One of the Panopticon surveillance devices mentioned in Bad Monkeys is something called a Library Binding, which can be installed or implanted in a book (the exact nature of the mechanism is never described) and that, among other things, maintains a record of which pages the book is opened to, for how long. Spend an hour studying the phosgene gas recipe in the Golden Book of Chemistry, and Panopticon will know.
What makes this idea goofily paranoid is that it involves books with actual bindings—the idea of “bugging” a print book seems nuts, although I suppose it’s not out of the realm of possibility if the CIA, or a sufficiently motivated MIT prankster, decided to do it. Monitoring an ebook reader, on the other hand, seems trivial, and I assumed plenty of folks had thought of it and at least a few might actually be doing it.
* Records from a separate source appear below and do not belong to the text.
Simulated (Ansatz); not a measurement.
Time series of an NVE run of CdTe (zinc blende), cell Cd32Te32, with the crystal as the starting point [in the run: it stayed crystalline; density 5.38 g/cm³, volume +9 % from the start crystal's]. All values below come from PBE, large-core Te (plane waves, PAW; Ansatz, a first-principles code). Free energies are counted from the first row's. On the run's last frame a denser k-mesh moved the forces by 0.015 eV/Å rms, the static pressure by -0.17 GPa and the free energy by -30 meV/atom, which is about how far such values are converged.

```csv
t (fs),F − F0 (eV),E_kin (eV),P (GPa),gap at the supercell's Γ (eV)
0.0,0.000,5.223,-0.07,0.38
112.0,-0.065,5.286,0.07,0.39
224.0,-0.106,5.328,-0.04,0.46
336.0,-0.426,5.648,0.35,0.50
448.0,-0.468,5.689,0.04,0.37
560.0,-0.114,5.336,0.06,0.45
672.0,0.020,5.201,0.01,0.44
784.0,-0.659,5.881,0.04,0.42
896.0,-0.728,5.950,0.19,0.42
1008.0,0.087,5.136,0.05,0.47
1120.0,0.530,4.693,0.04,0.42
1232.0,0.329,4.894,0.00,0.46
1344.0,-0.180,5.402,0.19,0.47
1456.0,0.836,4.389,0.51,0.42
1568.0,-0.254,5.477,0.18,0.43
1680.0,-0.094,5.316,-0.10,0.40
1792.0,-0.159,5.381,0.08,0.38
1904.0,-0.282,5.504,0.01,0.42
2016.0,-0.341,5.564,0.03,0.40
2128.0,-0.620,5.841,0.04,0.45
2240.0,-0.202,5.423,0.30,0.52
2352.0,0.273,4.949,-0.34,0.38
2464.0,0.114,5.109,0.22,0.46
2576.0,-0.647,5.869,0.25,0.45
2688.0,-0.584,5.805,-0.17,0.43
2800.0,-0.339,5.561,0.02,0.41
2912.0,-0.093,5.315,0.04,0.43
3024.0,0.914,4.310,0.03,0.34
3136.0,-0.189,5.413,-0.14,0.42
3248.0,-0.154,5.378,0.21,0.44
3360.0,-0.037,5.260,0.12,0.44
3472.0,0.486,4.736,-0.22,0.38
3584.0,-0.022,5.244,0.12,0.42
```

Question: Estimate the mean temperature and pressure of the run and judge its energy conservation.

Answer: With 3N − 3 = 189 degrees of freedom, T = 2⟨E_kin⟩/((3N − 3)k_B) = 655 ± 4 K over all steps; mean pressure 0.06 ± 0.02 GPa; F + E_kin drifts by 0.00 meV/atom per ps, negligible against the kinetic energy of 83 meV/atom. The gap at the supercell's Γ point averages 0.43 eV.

And then this morning I found out about this (via Tyler Cowen):
The Amazon Kindle, Kindle for iPhone and Kindle for iPad each provide a very simple mechanism for adding highlights. Every month, Kindle customers highlight millions of book passages that are meaningful to them.
We combine the highlights of all Kindle customers and identify the passages with the most highlights. The resulting Popular Highlights help readers to focus on passages that are meaningful to the greatest number of people. We show only passages where the highlights of at least three distinct customers overlap, and we do not show which customers made those highlights…
…the unspoken implication being, they could show which customers (or which customers’ Kindle devices) made which highlights if they wanted to—and also what pages those customers have bookmarked, and possibly how often they’ve accessed each book, and of course what ebooks they own, read or unread. All of which, again, is trivial from a technical standpoint. But it does raise the question of who else might be looking at that data stream, with or without Amazon’s cooperation. I’m not just talking about the government, either—imagine what Gawker could do with a record of some celebrity’s favorite book passages.